April 22, 2020

Workers' compensation benefit voided as a result of making a false statement or misrepresentation


Following establishing a claim for workers' compensation benefits by an employee [Claimant], which claim was subsequently amended twice to include other injuries, the self-insured employer [Employer] raised the issue of whether Claimant had violated Workers' Compensation Law §114-a by making a false statement or representation of a material fact for the purpose of obtaining workers' compensation benefits.

Following a hearing, a Workers' Compensation Law Administrative Law Judge [ALJ] found that Claimant violated §114-a and imposed a penalty of "a rescission of awards, as well as a disqualification of future awards." Claimant subsequently appealed a panel of the Workers' Compensation Board sustaining the ALJ's determination.

The Appellate Division upheld the Board's decision. Citing §114-a [1], the court explained that "A fact is considered material when it is significant or essential to the issue or matter at hand." Further, if supported by substantial evidence, the Appellate Division explained that the Board's determination that a person violated Workers' Compensation Law §114-a will not be disturbed.

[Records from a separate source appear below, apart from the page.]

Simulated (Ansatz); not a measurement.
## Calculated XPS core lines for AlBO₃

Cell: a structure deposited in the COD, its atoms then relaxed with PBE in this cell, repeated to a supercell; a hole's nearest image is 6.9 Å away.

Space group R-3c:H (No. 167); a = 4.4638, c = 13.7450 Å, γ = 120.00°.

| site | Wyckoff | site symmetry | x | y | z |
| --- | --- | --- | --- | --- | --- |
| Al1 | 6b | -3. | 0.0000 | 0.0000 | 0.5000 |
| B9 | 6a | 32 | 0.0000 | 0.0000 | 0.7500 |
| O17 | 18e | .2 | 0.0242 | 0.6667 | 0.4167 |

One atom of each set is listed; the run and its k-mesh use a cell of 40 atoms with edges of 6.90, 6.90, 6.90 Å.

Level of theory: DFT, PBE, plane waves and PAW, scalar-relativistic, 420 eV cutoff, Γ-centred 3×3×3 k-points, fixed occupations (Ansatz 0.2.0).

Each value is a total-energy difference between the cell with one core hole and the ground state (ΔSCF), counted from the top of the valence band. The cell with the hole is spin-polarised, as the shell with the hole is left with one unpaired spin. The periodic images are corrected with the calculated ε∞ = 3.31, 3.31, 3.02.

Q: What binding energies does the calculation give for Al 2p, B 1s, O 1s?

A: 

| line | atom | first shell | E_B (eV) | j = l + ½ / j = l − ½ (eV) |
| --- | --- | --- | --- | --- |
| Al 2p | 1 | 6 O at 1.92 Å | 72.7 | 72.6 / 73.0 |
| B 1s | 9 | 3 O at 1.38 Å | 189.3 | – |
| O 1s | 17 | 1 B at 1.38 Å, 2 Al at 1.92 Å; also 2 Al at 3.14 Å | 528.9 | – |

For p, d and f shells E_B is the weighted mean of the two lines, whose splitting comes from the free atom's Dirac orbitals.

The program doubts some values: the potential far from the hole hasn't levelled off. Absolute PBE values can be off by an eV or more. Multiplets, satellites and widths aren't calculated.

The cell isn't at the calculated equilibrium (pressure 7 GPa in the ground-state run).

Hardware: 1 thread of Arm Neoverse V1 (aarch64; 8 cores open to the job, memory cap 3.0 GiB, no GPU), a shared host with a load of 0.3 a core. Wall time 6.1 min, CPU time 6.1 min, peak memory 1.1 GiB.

In this instance the Board had found that Claimant violated §114-a by making a false statement of fact about her work activities and by failing to disclose critical information to an examining physician.*

Because substantial evidence supports the Board's determination that claimant violated Workers' Compensation Law §114-a, the Appellate Division held that "it will not be disturbed," and found Claimant's challenge to the imposed penalty to be without merit.

* The Appellate Division noted that its review of the record confirms the Board's finding that although Claimant testified that, since her classification with a permanent total disability, she had not worked in any capacity or run any businesses, in the subsequent disqualification hearing that Claimant stated that she had operated a photography business and took photographs for parties and family events.